Pension experts' calls for guidelines on how to calculate the critical yield for income-drawdown products are being ignored by the PIA.
Life offices use different methods to calculate the critical yield – the amount that investments must grow by to ensure that a client is not worse off than if they had taken an annuity. It takes account of charges, inflation and mortality drag.
But new evidence from M&G reveals that this can lead to differences of up to 50 per cent in critical-yield figures quoted by providers.
IFAs and product providers such as M&G and Carrington Investment Consult ants feel that the PIA must draw up a uniform method of calculation.
But PIA head of press Sarah Modlock says: "What we have at the moment is a framework for advice but to specify would be to dictate advice. It is highly unlikely that we will pin down the critical yield."
M&G conducted research into how two product providers calculate the critical yield for a 52-year-old man taking withdrawals of 50 per cent of the maximum allowed.

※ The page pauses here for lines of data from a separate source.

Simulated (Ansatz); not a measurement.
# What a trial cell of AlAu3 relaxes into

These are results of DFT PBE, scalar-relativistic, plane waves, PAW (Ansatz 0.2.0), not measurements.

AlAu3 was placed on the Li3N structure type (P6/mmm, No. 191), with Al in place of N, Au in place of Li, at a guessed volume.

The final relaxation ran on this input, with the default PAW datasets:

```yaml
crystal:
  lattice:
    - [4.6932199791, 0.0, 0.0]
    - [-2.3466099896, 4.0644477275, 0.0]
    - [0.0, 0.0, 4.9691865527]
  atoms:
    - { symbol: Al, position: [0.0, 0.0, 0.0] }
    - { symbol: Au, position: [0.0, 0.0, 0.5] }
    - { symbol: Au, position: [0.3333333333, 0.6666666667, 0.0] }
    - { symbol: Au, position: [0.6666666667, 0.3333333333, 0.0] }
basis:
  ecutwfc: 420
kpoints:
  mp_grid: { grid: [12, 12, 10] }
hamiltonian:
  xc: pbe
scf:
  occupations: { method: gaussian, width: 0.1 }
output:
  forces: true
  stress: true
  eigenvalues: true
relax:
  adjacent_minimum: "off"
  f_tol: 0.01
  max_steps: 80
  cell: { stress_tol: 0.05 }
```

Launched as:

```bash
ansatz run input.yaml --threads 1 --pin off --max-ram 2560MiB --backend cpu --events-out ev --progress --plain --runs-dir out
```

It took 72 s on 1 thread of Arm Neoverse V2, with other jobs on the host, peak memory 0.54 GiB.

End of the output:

According to M&G, provider A came up with a critical yield of less than 6 per cent but provider B's figure was 9.2 per cent for the same client.
Pensions marketing manager John Page says: "The IFA needs to understand the basis of a calculation in order to compare terms. We need regulations to lay down the preferred basis."
Carrington Investment Consultants' Paul Tinslay says: "There needs to be some sort of clarity from the PIA as to how critical yield needs to be undertaken."